Failure to Release Title IX Survey Results Silences Survivors
An article titled “Oberlin Completes 2022 Campus Climate Survey” published in the Review on April 22 reports on the recent completion of Oberlin’s fourth Higher Education Data Sharing Sexual Assault Campus Climate Survey. This survey is an important tool for the Office of Equity, Diversity, and Inclusion as it provides information about the sexual violence happening on campus and the ways in which students, faculty, and staff must address it. The results from this survey, however, are not publicly available. Withholding this information prevents students from knowing exactly what’s happening in their community and inhibits them from having a broader conversation about sexual assault.
Many colleges and universities utilize the same survey Oberlin administered to assess the prevalence of sexual assault on their respective campuses. Unlike Oberlin, however, many schools that conduct this survey share the information they collect. Kenyon College, Boston University, Northeastern University, and Regis College all conducted the same survey and published their results on their websites. Each of these reports includes exact statistics and can be accessed in a matter of minutes. However, the problem doesn’t only lie in the fact that Oberlin won’t release the data from the most recent survey — the College hasn’t released information from any of the surveys conducted in years past.

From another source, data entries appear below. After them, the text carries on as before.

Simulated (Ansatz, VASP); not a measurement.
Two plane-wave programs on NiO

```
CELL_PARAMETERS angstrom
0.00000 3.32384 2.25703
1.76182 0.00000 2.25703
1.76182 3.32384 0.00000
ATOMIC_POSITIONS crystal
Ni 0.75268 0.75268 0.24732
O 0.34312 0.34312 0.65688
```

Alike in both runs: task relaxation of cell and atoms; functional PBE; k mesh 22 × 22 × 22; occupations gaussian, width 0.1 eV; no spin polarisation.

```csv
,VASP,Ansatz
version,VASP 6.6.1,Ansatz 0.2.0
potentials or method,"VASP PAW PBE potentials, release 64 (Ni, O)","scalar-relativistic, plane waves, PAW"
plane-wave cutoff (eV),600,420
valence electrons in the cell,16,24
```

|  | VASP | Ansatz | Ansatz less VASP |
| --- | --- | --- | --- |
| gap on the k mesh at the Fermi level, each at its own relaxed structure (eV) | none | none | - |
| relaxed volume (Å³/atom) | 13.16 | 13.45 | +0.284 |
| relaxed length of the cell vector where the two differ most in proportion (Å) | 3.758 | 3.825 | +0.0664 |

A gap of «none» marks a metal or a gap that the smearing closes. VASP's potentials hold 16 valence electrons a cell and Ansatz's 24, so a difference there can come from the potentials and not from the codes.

The Review’s news article on the survey highlights the guarded nature of this information. “While students and faculty can request the data for research purposes, they are not allowed to disseminate it,” the article reads. Why can the results of the survey be accessed only under specific circumstances and in the name of research? Why are those who do have access to this information not allowed to share it? The prevalence of sexual assault on campus is something that the student body should be aware of.
While Oberlin does hold the Title IX-mandated compulsory consent education and bystander training to aid in minimizing the prevalence of sexual assault on campus, these efforts must continue outside of workshops in order to be effective. How can students understand the importance of this training if they can’t grasp the scope of the problem itself? Resources like Survivors of Sexual Harm & Allies and the Counseling Center are available to survivors, however, these outlets are ultimately remedial and can only really be utilized after harm has already been done. Oberlin is missing a crucial middle piece that addresses sexual harm on a cultural level, and those conversations can’t happen until we have the necessary information about the sexual harm that occurs on campus.
Withholding this information ignores the problem of sexual assault instead of addressing it and speaks volumes about the College’s priorities. Yes, confidentiality is extremely important when it comes to protecting survivors’ identities, but releasing data from an anonymous survey in the form of aggregate statistics would not breach this privacy or reveal any personal information. The only thing this nondisclosure protects is the false perception that sexual assault doesn’t happen, when it most certainly does.
Experiencing harm is already incredibly isolating. In addition to inhibiting critical conversations on campus, withholding information about the prevalence of this problem furthers feelings of isolation. By failing to speak out against a very real issue on campus, the College fails to acknowledge just how serious sexual assault is. It sends the message that they don’t care, that what happened to survivors doesn’t matter. Inadvertently, this enables a culture of tolerance toward sexual assault, one that lets abusers get away while telling survivors to deal with their problems silently and privately.
In an email I received from Oberlin Title IX Coordinator Rebecca Mosely, she wrote that some key statistics would be pulled from the most recent data and published in a report this fall. However, she did not say which statistics would be used or why the general data won’t be available, or provide any information from previous surveys. I’m not optimistic, as Oberlin often fails to keep its promises. Hopefully, if the results are released in the fall, next year will be different.
While I personally believe that this information should be made available on the College’s website so that prospective students know what they’re getting into, there is a middle ground. Oberlin could disseminate the data internally to students, faculty, and staff without releasing it to the general public. If students had this information, it would encourage us to become more vigilant and learn how to better support our peers.